Old rivalry but Dubs stronger than ever in new era

LEINSTER SFC FINAL:
Old rivalry but Dubs stronger than ever in new era

When the legendary teams managed by Seán Boylan were going about their business, they built an aura about themselves that endured for some time.

It is only in recent years that we are beginning to see the achievement of the Boylan era for what it was — an astonishing four titles won during a 12-year period before the sprawling Dublin metropolis ate into parts of the Royal County.

The Meath that invaded the capital back then before the Celtic Tiger were mostly great big unrepentant, unapologetic, unknowable and unremorseful men that ate the boys in blue for breakfast. Because of the legacy created by Lyons, Harnan, O’Malley, Hayes, McEntee, O’Rourke et al we still want to believe that Dublin versus Meath is still the quintessential clash of town vs country but deep down, we know the reality to be very different.

To paraphrase the Charlene one hit wonder, Never Been to Me (later parodied as Never Been to Meath by Dustin the Turkey), the Meath we think we know today is a “fantasy we create about people and places as we’d like them to be”.

A couple of months back, before a ball was kicked in Championship 2013, I spent some tenners on a few of those pre-championship provincial predictors that so many GAA clubs nowadays use a means of fundraising. I predicted that Kerry, Mayo and Donegal would win their respective provincial titles and out of mischief and respect, I chose Meath in Leinster — purely on the basis that they were the only team in the province that could muster up the chutzpah that would ensure they wouldn’t roll over and play dead when faced with Dublin.

That in itself is not enough anymore.

In Connacht, Galway would never have bended the knee to Mayo and likewise Limerick would’ve always fancied their chances of getting under Cork’s skin in Munster football but already this season we have seen how the realities of the modern game trample over all vestiges of tradition and over any misplaced sense of equality. Apart from London, only Wicklow and Cavan have managed to beat a team apparently above their station in this year’s championship. The day of David slaying Goliath appear long gone because Goliath just went and got himself a better defence, a better strategy, a bigger backroom team and he is unlikely to be taken out by one single, unsophisticated slingshot anymore.
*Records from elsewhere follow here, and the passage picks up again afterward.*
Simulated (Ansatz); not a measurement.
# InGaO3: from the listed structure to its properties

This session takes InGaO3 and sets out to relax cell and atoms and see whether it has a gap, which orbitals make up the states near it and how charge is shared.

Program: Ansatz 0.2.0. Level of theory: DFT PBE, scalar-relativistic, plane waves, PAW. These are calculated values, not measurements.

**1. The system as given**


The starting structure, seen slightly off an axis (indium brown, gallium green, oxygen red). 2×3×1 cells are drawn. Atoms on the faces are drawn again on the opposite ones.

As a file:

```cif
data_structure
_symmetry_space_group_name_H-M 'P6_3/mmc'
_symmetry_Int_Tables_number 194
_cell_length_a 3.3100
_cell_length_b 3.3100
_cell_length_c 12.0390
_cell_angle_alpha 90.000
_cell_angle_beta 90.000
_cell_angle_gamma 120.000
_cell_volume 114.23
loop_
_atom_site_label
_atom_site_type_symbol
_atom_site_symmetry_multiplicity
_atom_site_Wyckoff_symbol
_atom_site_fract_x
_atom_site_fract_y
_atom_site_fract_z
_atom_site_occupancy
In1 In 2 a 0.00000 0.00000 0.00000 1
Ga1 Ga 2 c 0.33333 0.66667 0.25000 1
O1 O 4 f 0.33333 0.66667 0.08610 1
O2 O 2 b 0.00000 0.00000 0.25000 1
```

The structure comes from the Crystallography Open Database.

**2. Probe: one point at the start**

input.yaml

I ticked the Meath box when it came to the Leinster Championship winners but even I don’t believe that. How could you? Where can you see Meath making hay tomorrow? Graham Reilly, their standout performer to date because of his lung-bursting runs that sometimes end up in scores, sometimes not, is going to come face to face tomorrow with someone who is just as quick, just as strong and probably will stay the course a bit longer. Whether it’s James McCarthy or Jack McCaffrey picking him up, Reilly is going to have to come up with even more than we’ve seen to date from him.

Damien Carroll has the mobility and the elusiveness to give Ger Brennan a bit of bother but the hope that Eamonn Wallace’s pace, Michael Newman’s ability from freesor Stephen Bray’s craft will trouble the Dublin rearguard is innocent at best.

Conor Gillespie and Brian Meade might relish a traditional battle for clean possession from kickouts but given the high tempo nature of Stephen Cluxton’s restarts for Dublin, it is likely Meath will be depending largely on their goalkeeper, Paddy O’Rourke for a break-even situation here. We saw in the league final how Tyrone won a huge percentage of Niall Morgan’s kick-outs launched right down the middle but the likes of Seamus Kenny, Mickey Burke, Padraic Harnan and Peadar Byrne are going to have to be diving on every breaking ball for Meath to get a foothold in the game.

Further back the field, Meath might expect to fare better against Dublin’s attack than either Westmeath or Kildare did up to now. In Donal Keogan, they have one of the very best tacklers in the game right now and Kevin Reilly generally does well on Bernard Brogan. Bryan Menton is more than capable of contributing to the cause too.

One of the things that struck me watching last Sunday’s Munster final is that Cork might have benefited from having an actual full-back-line that wanted to play as full-backs — that is two corner-backs and a traditional full-back. While we all know that the game isn’t played like that anymore, it can sometimes be an advantage having natural full-back-line players playing in their natural positions. Meath have those tomorrow and that must count for something.

Other things in Meath’s favour? The stability of the O’Dowd, Giles, Kelly and Brady combination on the sideline after the divisiveness of previous regimes, a better balance struck between smaller size and more mobility up front, more intelligent movement, better support play, better angles of running and most noticeably of all, better foot-passing in recent games.

The challenge for Meath tomorrow is that they’ve never been exposed to the type of game that Dublin play. How do you stop attackers working so well off each other, looping around the ball-carrier to create scoring chances? What do they have to do to stop a team who’ve scored 25 goals and 326 points in their 16 competitive games this year? An average scoring rate of 25 points a game is phenomenal and unless Meath find some way of slowing Dublin down, getting a hand in, standing them up when they shoot for goal and generally frustrating them, they could be in for a torrid afternoon.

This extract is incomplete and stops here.